Gothic style architecture is primarily associated with medieval Europe, but echoes of it can also be found in Moscow, and in the decoration of buildings of different eras. We will tell you about the most curious examples of Moscow Gothic.
The estate museum is one of the first significant monuments of the pseudo-Gothic or “Russian Gothic” style, which was popular at the end of the 18th century. The architectural ensemble of the park, with three palaces and many wings, was built by famous Russian masters Vasily Bazhenov and Matvey Kazakov. The Gothic decor of the estate has not been preserved in its entirety, but individual elements of it can still be seen today, such as the Great Bridge, with archways similar to cathedral portals.
The main building of TsUM (today, the elite department store consists of several buildings) was built in 1908, designed by Roman Klein, one of the main representatives of Russian Neo-Gothic architecture. The seven-story building was built of reinforced concrete structures designed for the construction of New York City skyscrapers, and its unusual facade still stands out today against the neighboring classical buildings. Another famous architect, Vladimir Shukhov, also had a hand in the creation of TsUM: he designed the building’s ceiling.
Italian architects played an active role in the construction of the Kremlin. They came up with the characteristic jagged shape of the towers, replaced white stone with red brick, and built several of the Kremlin towers. The St. Nicholas Tower was built in 1492 by architect Pietro Antonio Solari, and several centuries later, rebuilt by another Italian, Luigi Rusca, in Gothic style. It was then that the tower received its recognizable features: an octagonal tier with a high tent and white-stone openwork ornaments.

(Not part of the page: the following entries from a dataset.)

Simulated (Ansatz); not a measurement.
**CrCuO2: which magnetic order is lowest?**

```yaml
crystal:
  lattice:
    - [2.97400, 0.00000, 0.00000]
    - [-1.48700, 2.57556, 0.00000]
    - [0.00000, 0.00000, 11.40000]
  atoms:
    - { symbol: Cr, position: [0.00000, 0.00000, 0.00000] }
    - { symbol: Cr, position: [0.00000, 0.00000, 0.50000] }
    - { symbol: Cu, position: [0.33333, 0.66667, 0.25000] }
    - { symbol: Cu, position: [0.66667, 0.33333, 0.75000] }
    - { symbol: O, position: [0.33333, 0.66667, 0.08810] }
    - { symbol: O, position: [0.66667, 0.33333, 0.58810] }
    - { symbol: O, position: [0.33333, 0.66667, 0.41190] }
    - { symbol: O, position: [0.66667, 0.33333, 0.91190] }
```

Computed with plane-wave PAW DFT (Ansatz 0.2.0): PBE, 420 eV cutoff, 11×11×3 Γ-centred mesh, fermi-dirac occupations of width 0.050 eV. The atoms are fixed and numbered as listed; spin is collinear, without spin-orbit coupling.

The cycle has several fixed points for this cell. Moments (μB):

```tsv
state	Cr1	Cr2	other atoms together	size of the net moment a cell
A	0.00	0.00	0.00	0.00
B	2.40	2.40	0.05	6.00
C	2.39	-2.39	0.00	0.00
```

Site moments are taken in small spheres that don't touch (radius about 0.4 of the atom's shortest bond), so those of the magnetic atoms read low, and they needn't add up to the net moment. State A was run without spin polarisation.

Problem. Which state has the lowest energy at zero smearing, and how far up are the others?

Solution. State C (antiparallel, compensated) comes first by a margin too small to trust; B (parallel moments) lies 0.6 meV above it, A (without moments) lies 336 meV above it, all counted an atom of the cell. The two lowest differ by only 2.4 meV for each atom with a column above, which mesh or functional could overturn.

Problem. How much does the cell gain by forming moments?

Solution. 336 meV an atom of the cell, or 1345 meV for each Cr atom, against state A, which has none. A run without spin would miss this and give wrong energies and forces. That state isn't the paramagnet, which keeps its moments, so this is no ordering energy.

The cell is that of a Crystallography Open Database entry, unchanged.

Moscow’s oldest Lutheran church is a modern building designed by Aleksandr Meingard, a founder of the Moscow Architectural Society, in the middle of the last century. The cathedral has classic neo-Gothic features — patterned windows, high arched openings, and a tower with a spire. The bell was personally donated to the church by Kaiser Wilhelm I. In the 20th century, the cathedral was destroyed almost to the ground, but it has been faithfully recreated. The building is now used for organ concerts.